The MPDATA code distinguishes two groups of data: (i) a large set of 3D arrays (matrices) of floating-point type processed during MPDATA computation, and relatively small packages of data of various types required for the loop-level management with the proposed scheduler. For performance reasons, it is of vital importance to allocate the first group of data closest to a physical core on which a given OpenMP thread or MPI process is executed. For the OpenMP version, achieving this goal is based on utilizing the first-touch policy with parallel initialization. For the MPI version, specifying the alloc_shared_noncontig info key enables to allocate the first group of data in noncontiguous memory regions, and as a result allow eliminating negative ccNUMA effects.

The noncontiguous memory allocation strategy also permits us to avoid replications of data of the first group between MPI processes. In contrast, we propose replicating the read-only data of the second group to expose their copies individually to each MPI process. Because of heterogeneity and fine-grain nature of these data, this replication data strategy definitely simplifies the structure of code at the negligible cost of extra memory consumption.

figure b

5.3 Synchronization

Besides solving issues of data parallelism, memory allocation and data sharing, the new version of MPDATA requires also providing an efficient synchronization mechanism. We solved [10] this issue for the OpenMP code by developing the custom mechanism for our data-flow strategy. This mechanism uses low-level compiler intrinsincs such as fetch-and-add instruction. This solution negatively affects the code portability across emerging compilers and CPU architectures, due to the need for validation of the correctness of code before its real use.

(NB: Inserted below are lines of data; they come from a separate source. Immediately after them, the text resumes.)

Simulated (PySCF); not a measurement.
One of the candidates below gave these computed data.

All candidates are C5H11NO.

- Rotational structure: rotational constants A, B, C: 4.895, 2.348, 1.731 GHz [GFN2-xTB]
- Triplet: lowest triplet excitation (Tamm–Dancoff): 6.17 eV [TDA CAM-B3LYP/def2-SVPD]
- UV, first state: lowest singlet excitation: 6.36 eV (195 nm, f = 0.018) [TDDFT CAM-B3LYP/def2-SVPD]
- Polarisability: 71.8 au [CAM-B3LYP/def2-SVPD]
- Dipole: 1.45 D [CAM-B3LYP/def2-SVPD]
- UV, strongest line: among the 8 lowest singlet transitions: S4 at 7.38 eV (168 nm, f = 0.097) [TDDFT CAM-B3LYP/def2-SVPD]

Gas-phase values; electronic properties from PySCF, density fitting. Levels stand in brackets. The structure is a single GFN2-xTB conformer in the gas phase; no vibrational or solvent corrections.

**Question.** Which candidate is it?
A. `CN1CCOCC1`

In contrast, the MPI-3 version delivers programming solutions that allow the portable implementation of the proposed synchronization strategy. This implementation is based on the non-blocking barrier MPI_ibarrier and corresponding MPI_Waitall routine used for the subsequent completion. Following the scheme of inter-core data traffic in the MPDATA application outlined in [10], the execution of computations by a given core depends on outcomes generated by two neighbor cores placed on its right and left sides (see also Fig. 1d). As a result, the data-flow strategy can be successfully implemented by starting the non-blocking synchronization for the left neighbor of every core, next for its right neighbor, and afterward waiting until all of the cooperated cores complete the synchronization operations identified by MPI requests (Listing 5.2).

figure c

The MPI SHM interface assumes also an explicit use of synchronization to ensure memory consistency, as well as the visible of changes in memory to the other processes [14]. In consequence, we select the passive target synchronization model, defined by the pair of MPI_Win_lock_all and MPI_Win_unlock_all functions. These functions specify the time interval, called an RMA access epoch, when memory operations are allowed to occur. Afterward, the MPI_Win_sync function has to be used to ensure completion of memory updates before using the MPI_ibarrier that synchronize all processes in time [14].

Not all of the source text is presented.